If you’re reading this, be present because you’re already where you want to be, open your eyes to it. 

The past, it’s like looking at a painting you know all too well. But every time you revisit it, there’s something different, a little smudge of change here and there, a different stroke completely altering the blend of color. Reminders of warm fuzzy memories or experiences you might not look back at. Things that you wish you could, oh so get back, so close yet so far, things that you can almost grasp, things you want to hold onto, you replay those moments over and over. Every second in retrospect reveals something so profoundly different about you. But eventually it becomes hazy, like a fog tinted window, you can see it, but not vividly anymore. You remember the details, in words, but not the way you felt. Because you fear that once you feel that way again, you’d never want to move forward, because that one part of your life that you held so dearly close, is no longer there anymore. 

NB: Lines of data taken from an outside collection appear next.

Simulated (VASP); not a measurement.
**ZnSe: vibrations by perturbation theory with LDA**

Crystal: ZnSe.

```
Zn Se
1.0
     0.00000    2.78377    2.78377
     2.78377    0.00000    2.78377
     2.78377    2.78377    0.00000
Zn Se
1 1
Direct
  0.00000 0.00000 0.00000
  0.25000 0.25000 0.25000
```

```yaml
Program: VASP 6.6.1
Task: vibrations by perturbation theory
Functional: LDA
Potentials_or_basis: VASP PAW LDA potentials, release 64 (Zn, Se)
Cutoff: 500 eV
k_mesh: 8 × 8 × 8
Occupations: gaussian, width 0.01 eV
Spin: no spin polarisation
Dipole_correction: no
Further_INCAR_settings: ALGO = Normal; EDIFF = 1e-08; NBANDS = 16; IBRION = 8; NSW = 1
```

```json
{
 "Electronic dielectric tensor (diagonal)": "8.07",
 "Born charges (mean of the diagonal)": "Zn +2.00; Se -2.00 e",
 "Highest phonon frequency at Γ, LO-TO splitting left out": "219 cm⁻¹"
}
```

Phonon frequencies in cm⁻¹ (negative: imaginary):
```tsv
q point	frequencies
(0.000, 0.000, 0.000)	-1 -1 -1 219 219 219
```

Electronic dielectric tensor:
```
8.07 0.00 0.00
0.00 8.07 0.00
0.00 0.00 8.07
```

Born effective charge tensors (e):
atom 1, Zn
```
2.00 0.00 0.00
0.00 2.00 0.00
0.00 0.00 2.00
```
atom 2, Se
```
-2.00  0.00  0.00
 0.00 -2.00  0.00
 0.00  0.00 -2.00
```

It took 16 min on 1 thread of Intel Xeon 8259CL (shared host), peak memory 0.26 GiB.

“I wish I could chang- , I wish I could just go ba-”, “ I wish I had reached out to that friend, I wish I could have said more, said things differently, said the things that I truly felt”. You know that feeling all too well. However, the reason you also miss those moments so much, is because they came to an end. 

Those were my exact feelings in my heart when two people who I had known back in high school ended up taking their own life. Why? Because they never felt that they mattered, that the world around them would have been a better place without them. No one accepts them for who they are, or at least they believed so. It made my throat dry when I uttered the sentence “I wish I would’ve tried to know how they were feeling”. The questions are never ending, because you can never really tell what goes on, in someone’s mind. That’s the problem with anything that debilitates your mind; it festers for years. Small little things all add up, you feel like you don’t fit in, you’re not a part of something. The way you think, feel, act, express. Do these even matter? You feel that you’re alive, only because you don’t want to die.  

When I first came to Syracuse, I felt unheard, I felt that it was difficult to fit in, because I was from a different place, because I looked different, that I didn’t matter. I felt as though I was not meant to be here, I was just someone who landed up here, because I was paying tuition fees. It was this feeling of absolute apathy coupled with trouble in forming meaningful connections or relationships, all owing to my own sense of insecurities and past experiences creeping into my life. 

 I had closed my eyes to the good, and only paid attention to the negative. My mind would wander, constantly engaged in this inner conflict from which I didn’t see any reprieve or peace. Until eventually, I found someone, who made me open my eyes, to the good here. Made me learn about myself, about valuing myself, making me realize how much impact I could have on any place and on any person. It’s always just one person, only one, that makes you realize how much importance your life holds in this world and how distinct as well as unique you are as a person. No matter how many flaws you see in yourself, they see past them, only seeing the best of you. No matter how mistakes you make, they only see how true your intentions were. They see you for who you are and accept you for that. 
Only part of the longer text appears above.